As I have pointed out before, without real adoption data, it is hard to gauge whether customers are really interested in a particular platform. We know server adoption data for Linux with reasonable accuracy. At last glance it is large, and rapidly growing, outpacing the market growth, and its rivals growth. This tends to have secondary effects, on to those in a moment.
We do not know desktop usage growth across the market in any detail. That said, we have deployed multiple Linux desktop workstations for users as their primary system. We see a strong growth in it, and are hopefully well positioned to deal with demand (multicore units with gobs of processing power and ram). Note: We tried this recently with windows x64 (which I liked) but the lack of drivers for critical bits for our customers wound up preventing them from using it. Every (open source) driver in the kernel in Linux available for 32 bit systems is available for 64 bit systems, with pathological exceptions (hard wired 32 bit codes).
One of the side effects of platform growth, real platform growth that is, is that developers ramp up targeting it. They will target a platform they believe they can make money on. They will leave platforms they cannot. Unix has lost (or is losing) most of its developers in favor of Linux. Now it appears that this is occurring in windows as well.
Now back to that pesky adoption data. Way back here I had postulated that adoption rate data was critical. Moreover I noted that without it, if the market adoption rate for CCS was 0.1% or so, that
Of course, it could be a 0.1% (19 clusters per year of about 32 nodes in size) in which case it is a $280k market to Microsoft.
Now count how many clusters were on that Microsoft press release from ISC. Lets assume, generously, that 1/10th of the clusters installed with CCS made it onto that list (I personally guess it is closer to 1/2 to 1/3), so lets call it ballpark about 150 clusters with CCS (remember, I am being generous). This puts the entire CCS revenue below $28M. Again, I make assumptions on cluster size.
Like above on the market targeting, we want to know how large the windows HPC market *really* is. It is (and has been for a while) fairly obvious that the Linux market is growing at the expense of some other market(s). On the HPC side, Linux has been driving this market, with staggering growth rates. In order for the CCS to be compelling, it needs to exceed these growth rates. Sustainably.
I am not convinced it is. Moreover, there is mounting evidence that Linux adoption is growing at a faster rate than the market is growing. That market share has got to come from somewhere. OSX isn’t growing appreciably (though iPhone is about to double/treble the installed base overnight) as far as I am aware (and please point out to the contrary if this is true). Solaris is exhibiting minimal growth, slower than the market. Thats sort of like a bank account with an interest rate below inflation. Yeah, the amount of money is increasing over time in it. But the value of that money is decreasing faster than the rate at which the amount of money is increasing … net you are losing money. Solaris is doing that with relative market share.
Developers are going to follow what they perceive to be the growth markets. Why invest money when there is no return? Similarly, why develop for platforms upon which the return is low when you can invest that same effort for markets where the return is high … . Developers have to be pragmatic.

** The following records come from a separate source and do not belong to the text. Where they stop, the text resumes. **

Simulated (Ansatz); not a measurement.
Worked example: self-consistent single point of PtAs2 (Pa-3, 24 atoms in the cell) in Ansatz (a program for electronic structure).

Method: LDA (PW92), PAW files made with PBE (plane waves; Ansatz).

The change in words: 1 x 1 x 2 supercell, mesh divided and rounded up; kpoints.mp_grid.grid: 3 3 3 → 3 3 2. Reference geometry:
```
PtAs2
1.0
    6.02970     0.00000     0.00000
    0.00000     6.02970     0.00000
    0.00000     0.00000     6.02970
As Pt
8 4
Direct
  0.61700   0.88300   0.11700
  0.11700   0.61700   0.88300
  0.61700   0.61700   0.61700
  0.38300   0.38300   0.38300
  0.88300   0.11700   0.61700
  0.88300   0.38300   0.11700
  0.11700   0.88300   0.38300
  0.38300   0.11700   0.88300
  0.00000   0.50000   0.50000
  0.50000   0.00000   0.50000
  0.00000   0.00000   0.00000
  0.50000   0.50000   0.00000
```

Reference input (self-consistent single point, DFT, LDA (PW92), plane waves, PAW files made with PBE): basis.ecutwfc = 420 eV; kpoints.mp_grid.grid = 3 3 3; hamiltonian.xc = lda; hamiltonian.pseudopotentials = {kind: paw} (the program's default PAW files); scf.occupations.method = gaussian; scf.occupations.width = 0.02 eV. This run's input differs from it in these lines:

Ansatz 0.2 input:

If you want to know what a company is going to be doing in the next 3 to 6 months, look a who they are hiring (or firing). If you want to know where the future apps are going to be, ask the developers. They look at adoption data. Some do trailblazing. Most have to see an “R” higher than the “I” to justify the effort. More importantly, adding platforms increases costs. Those costs need to be offset by future revenue and profits. Increasing platform count is not a good thing unless the platform you are expanding to is growing rapidly. And even then, you want keep the costs down, so if you adopt a new one, you might be dropping an old one, where growth is stagnant, and there are few new or existing customers.
Users follow developers, and developers follow users. Its a vicious cycle. Chicken and egg.